You push it and whatever it is that has been the focus of your attention stops -- enabling you to either do something else for the moment or, if the object of your attention is especially compelling -- reflect on the meaning of whatever it is you've been focusing on.

In today's hyper-caffeinated, attention deficit-disordered world, most of us long for a pause button powerful enough to stop more than just our electronic devices. Like our endlessly spinning hard disk of a brain, for example. Or the downward spiral of the economy.

Unable to find it, we seek out both reasonable and unreasonable facsimiles: vacations, absurd TV shows, movies, alcohol, drugs, yoga, meditation, online poker and sleep.

Barbara Bash, in her groundbreaking book, True Nature: An Illustrated Journal of Four Seasons, offers us another choice, one she made a few years ago -- seasonal retreats -- an experience she manages to turn into an art form, both figuratively and literally.

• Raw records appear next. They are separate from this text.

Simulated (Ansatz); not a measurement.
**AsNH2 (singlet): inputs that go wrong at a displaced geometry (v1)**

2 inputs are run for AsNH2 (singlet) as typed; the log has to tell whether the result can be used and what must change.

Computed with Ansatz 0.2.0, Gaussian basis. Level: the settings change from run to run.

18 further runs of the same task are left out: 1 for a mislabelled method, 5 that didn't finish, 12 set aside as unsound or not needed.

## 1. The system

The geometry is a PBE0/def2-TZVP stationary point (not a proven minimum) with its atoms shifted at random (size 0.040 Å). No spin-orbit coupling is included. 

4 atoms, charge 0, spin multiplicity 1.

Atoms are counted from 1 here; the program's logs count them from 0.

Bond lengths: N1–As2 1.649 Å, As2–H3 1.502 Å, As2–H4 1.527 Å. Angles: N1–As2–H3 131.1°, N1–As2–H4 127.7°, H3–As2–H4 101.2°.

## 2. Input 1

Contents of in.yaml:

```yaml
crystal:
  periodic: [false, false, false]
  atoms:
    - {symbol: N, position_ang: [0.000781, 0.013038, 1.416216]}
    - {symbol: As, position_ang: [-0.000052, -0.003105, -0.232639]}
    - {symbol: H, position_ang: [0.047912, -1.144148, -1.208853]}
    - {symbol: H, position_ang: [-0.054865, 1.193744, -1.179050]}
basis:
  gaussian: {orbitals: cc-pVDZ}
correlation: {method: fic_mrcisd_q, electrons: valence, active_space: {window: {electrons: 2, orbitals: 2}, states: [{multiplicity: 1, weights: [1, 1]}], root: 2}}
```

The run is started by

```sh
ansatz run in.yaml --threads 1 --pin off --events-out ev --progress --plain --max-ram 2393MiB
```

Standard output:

The soulful Ms. Bash, armed only with a suitcase, art supplies, food, water and a healthy amount of self-deprecation, courageously adventures into the unknown to discover what she deftly refers to as "true nature" -- a phrase the reader soon learns has two deeply connected meanings; 1) The authentic essence of the natural world; 2) The authentic essence of the one who seeks the authentic essence of the natural world -- two sides of the same coin which Ms. Bash tosses high into the rarified air of her ancient quest for authenticity.

An accomplished children's book author, illustrator, watercolorist and Buddhist practitioner, Barbara chronicles, in exquisitely crafted word and image, the birth, growth, dying and death of a world few of us ever pause long enough to notice, much less see.

Make that two worlds -- the world around us and the world inside us -- two worlds that, by the end of the book, are experienced as one.

As a man who toggles back and forth between the nanosecond 21st century business world and my own ancient quest for timeless meaning, I found True Nature to be a highly refreshing, enlightening and inspired reminder of what it really means to be alive. Kudos to Barbara Bash for slowing down just enough to wake us all up.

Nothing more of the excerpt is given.